Remove < 0 values & delete rows

Question

Edit, have added code below

First, sorry, I can't think if a good reproducible example at the moment, but my question I think can be answered without it.

My data involves some line graphs taken from a manually operated testing machine. Because it's manually operated we get variable start times and thus the data is not properly "overlapped" with one another.

This was solved previously by using the following code:

#import data
x <- read.csv("smoke.csv", head=T, sep=",")

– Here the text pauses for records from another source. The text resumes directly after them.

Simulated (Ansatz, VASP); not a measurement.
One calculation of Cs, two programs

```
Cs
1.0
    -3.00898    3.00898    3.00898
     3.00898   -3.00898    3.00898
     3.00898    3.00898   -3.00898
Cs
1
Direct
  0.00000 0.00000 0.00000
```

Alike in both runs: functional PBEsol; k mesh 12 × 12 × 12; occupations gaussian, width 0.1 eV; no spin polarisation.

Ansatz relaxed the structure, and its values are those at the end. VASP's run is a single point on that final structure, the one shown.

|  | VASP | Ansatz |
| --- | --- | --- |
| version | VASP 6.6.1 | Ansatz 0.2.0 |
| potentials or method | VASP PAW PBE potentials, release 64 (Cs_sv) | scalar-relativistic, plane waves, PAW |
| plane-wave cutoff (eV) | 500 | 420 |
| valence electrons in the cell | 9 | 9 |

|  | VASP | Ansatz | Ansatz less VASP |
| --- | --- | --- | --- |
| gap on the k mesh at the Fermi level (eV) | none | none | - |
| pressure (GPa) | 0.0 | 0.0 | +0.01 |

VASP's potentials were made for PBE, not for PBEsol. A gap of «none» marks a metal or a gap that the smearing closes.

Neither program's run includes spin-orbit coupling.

#flag '0' values, remove all zero values
row_sub = apply(x, 1, function(row) all(row > 0))
y <- x[row_sub,]

This worked before because of the small sample size and relatively tight timings. With more samples I'm now getting some 'clipping' in the graphs:

I'm no expert so excuse the explanation: 'row_sub' is a modified version of 'x' which only keeps rows in which ALL values are > 0

The problem with this is illustrated in the attached image right here. We can see the first sample is okay because it probably took the longest to insert into the apparatus. But the operator got better throughout the test, reducing sample feeding times, leading to the extreme clipping seen in sample4.

I know I can easily do this manually by simply deleting the leading zero values for each sample, then clipping the tail end of all the data to make sure they all have equal data points. But I can't figure out how to do it in R.

Edit Here is the data: http://pastebin.com/iEW4sH2a

# Check & load required packages 
if (require("grid") == FALSE) install.packages("grid")
if (require("ggplot2") == FALSE) install.packages("ggplot2")
if (require("gridExtra") == FALSE) install.packages("gridExtra")
if (require("flux") == FALSE) install.packages("flux")
if (require("matrixStats") == FALSE) install.packages("matrixStats")
if (require("mgcv") == FALSE) install.packages("mgcv")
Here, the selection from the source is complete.